Artists and musicians carve out elbow room wherever they can, from spare bedrooms and empty garages to posh studio spaces and art cooperatives.

Charles Martin July 27th, 2011

Procrastination and distraction are the natural predators of the professional artist. Success in the art world hinges on producing work without the benefits of domineering bosses or highly structured workplaces.

To ensure an ideal creative environment, finding the right space — whether a spare room or rented studio — becomes critical to building a career.

Space for the creative types is available for rent at places like Downtown Music Box and the soon-to-be-completed Paseo Plunge, but creatives aren’t always flush with cash, so working from home is a tempting way to save money. According to drummer and producer Steve Boze of Breathing Rhythm Studio, running a recording studio from home is difficult.

“Living where I work took a learning curve of discipline, but it really allows me to do my job more effectively, and is crucial to my quality of life,” Boze said. “I’m constantly seeking out motivation to deal with temptations of procrastination, but thankfully, it’s easy to find motivation in the people that I get to work with.”

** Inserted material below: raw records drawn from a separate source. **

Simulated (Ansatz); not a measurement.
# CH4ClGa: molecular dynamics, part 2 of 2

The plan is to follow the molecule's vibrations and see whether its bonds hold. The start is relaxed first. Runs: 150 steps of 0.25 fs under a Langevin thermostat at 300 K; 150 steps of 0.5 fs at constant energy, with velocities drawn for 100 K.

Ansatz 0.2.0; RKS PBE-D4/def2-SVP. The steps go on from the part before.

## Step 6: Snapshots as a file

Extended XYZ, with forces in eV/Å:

Nomadic artists skipping across the country to promote their work have an even tougher time finding the time and space to create. Metro ceramic artist Nicole Moan spends so much time on the West Coast that she took up a separate studio apartment in an artist’s loft in a suburb of Los Angeles. Establishing a home away from home not only saves her money in hotel fees, but also affords her the chance to create tile murals or her signature ceramic corsets, whether she is in the midst of a promotional tour or back in Oklahoma City working from her home.

Artist Nicole Moan’s bathroom
Moan even utilized her own house as a life-size sketch pad, creating 3-D ceramic murals that double as flooring throughout her house and cover every inch of her bathroom in a lush and vibrant underwater scene.

But for every artist who can churn out work wherever they are, there are other artists like Jerrod Smith who prefer to have a separate studio where they can immerse themselves into a creative environment. In August, he will be opening The Society, an artist cooperative based in a warehouse nestled against the Plaza District on Blackwelder Avenue.

“It’s a growing district, people are interested in what’s happening,” he said, “so it’s a place where people are already seeking this environment.”

Smith said The Society will add a sense of the district as a working arts neighborhood. “We are selling artwork (in the Plaza), but there is no one actively producing work where people can come into the studio environment and check out the process. Seeing the end result is one thing, but seeing the process is just as important.”

Being a part of a shared creative environment has always helped Smith work, so he hopes to create that same vibe in The Society.

“I’d eventually like to have artists come in and do two-week residencies where we would set up a show for them before they take off to go home,” he said. “I want, when they go home, to tell people that Oklahoma is legit.”